A series of articles looking at the new rules regarding section 21 notices – applicable in England only – for tenancies created after 1 October 2015.
Time limits for service of the section 21 notice
In the past, it was common for a section 21 notice to be served at the start of a tenancy, as a precautionary measure only. Whether or not the landlord intended to actually use it.
This practice will now have to end. Under the new wording inserted into the Housing Act by the Deregulation Act 2015:
(4B) A notice under subsection (1) or (4) may not be given in relation to an assured shorthold tenancy of a dwelling-house in England—
(a) in the case of a tenancy which is not a replacement tenancy, within the period of four months beginning with the day on which the tenancy began, and
(b) in the case of a replacement tenancy, within the period of four months beginning with the day on which the original tenancy began.
(4C) Subsection (4B) does not apply where the tenancy has arisen due to section 5(2).
What does that mean? Well, my understanding is that a ‘replacement tenancy’ is where a new tenancy agreement is entered into between the same landlord and tenant for the same property.
So the section 21 notice can only be served after four months after the start of the original tenancy. If after the end of the original fixed term, the tenancy continues as a new periodic tenancy (under s5(2)), then the time limit does not apply.

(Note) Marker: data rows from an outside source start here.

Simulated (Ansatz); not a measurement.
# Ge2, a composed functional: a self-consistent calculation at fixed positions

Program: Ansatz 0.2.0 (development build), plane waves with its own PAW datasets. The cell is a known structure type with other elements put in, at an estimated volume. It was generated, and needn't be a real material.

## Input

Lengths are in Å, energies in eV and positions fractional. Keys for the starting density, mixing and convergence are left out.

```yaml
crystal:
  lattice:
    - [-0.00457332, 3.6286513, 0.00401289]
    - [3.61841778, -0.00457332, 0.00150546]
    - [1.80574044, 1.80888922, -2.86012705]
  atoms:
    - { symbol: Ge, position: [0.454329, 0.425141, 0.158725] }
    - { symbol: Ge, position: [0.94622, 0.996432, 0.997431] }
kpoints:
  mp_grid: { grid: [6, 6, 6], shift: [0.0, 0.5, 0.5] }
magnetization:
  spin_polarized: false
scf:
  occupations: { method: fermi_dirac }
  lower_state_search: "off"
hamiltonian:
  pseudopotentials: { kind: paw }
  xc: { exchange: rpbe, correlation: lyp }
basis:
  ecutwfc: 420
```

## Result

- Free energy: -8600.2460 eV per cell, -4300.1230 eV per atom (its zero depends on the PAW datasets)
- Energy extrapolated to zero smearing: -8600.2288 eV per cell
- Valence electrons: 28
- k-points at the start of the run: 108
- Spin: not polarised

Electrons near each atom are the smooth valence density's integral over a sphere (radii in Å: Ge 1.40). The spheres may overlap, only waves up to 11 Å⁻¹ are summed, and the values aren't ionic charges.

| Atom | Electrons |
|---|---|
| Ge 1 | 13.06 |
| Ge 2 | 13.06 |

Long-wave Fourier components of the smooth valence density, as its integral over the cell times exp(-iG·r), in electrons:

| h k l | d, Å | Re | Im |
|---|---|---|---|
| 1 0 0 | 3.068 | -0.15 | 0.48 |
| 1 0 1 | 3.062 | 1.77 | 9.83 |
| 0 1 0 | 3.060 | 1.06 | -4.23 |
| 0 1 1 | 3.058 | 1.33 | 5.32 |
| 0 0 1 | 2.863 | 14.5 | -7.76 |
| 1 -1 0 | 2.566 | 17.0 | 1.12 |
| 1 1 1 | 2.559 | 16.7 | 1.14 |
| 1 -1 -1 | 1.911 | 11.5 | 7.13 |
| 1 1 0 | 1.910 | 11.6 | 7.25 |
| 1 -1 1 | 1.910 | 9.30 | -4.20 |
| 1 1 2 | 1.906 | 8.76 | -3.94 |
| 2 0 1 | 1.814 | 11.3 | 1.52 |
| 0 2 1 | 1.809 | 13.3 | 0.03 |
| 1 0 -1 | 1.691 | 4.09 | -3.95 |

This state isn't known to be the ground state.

That is all well and good – but what if the new tenancy is not exactly the same? For example, if one of the tenants has left and has been replaced with someone new?
It looks as if the four-month prohibition on section 21 notices will then also apply to that tenancy, as it will not be exactly the same – and the new tenant should have the benefit of the four-month prohibition.
Time limits for using the section 21 notice
This is now subject to new sections 4D and 4E
(4D) Subject to subsection (4E), proceedings for an order for possession under this section in relation to a dwelling-house in England may not be begun after the end of the period of six months beginning with the date on which the notice was given under subsection (1) or (4).
(a) a notice under subsection (4) has been given in relation to a dwelling-house in England, and
(b) paragraph (b) of that subsection requires the date specified in the notice to be more than two months after the date the notice was given,
proceedings for an order for possession under this section may not be begun after the end of the period of four months beginning with the date specified in the notice.
Clearly the new rules are intended to limit the period of time that landlords will have to use the section 21 notice.
However, I can see that there may be scope for argument here. For example:
The meaning of ‘given’
4D says ‘on which the notice was given’ – what does the word ‘given’ mean? Does it mean
- the date of issue
- the date it is actually handed to the tenant or is received by them (for example via the post) or
- the date it is deemed served under the deemed service rules in the Civil Procedure Rules?
The ordinary English meaning of the word ‘given’ would indicate 2 but in some cases it will be impossible for the landlord to know when this is. So it will probably be taken as 3. But that is by no means certain.
So landlords are advised to issue their proceedings well before the end of the period to minimise the tenants opportunities to challenge on this basis.
Differences for longer periodics
Then what about 4E? Here, if a periodic tenancy is longer than one month, then Instead of making the period the notice can be used relate to when it was served, the period will be four months (as opposed to six) and will relate to the expiry date given in the notice.
Arguably this could be further forward in the future. Under the new subsection 4ZA, section 21(4) notices no longer need to give a date which is a last day of the period of the tenancy. So the date can be any date the landlord wants.
Which means that where a periodic tenancy is longer than a month, the landlord will be able to move forward into the future the period of time the notice can be acted upon, by giving a later expiry date.
This may or may not be significant, but it is interesting.
The effect of these new rules will almost certainly be that landlords will usually only serve a section 21 notice when they actually want to evict the tenant. Rather than, as now, where section 21 notices are often served routinely as a matter of course.
One possible effect of this could be the interpretation of the guidance for statutory rehousing of tenants in priority need. At the moment, service of a section 21 notice can’t really be considered as a real threat to a tenant, as it is so often served in circumstances where it is nothing of the kind.
However under the new rules – service of a section 21 notice will normally mean that a landlord is intending to use it. Will this affect the way the notice should be treated by Homelessness Officers?
Do you have any views on the new time limits?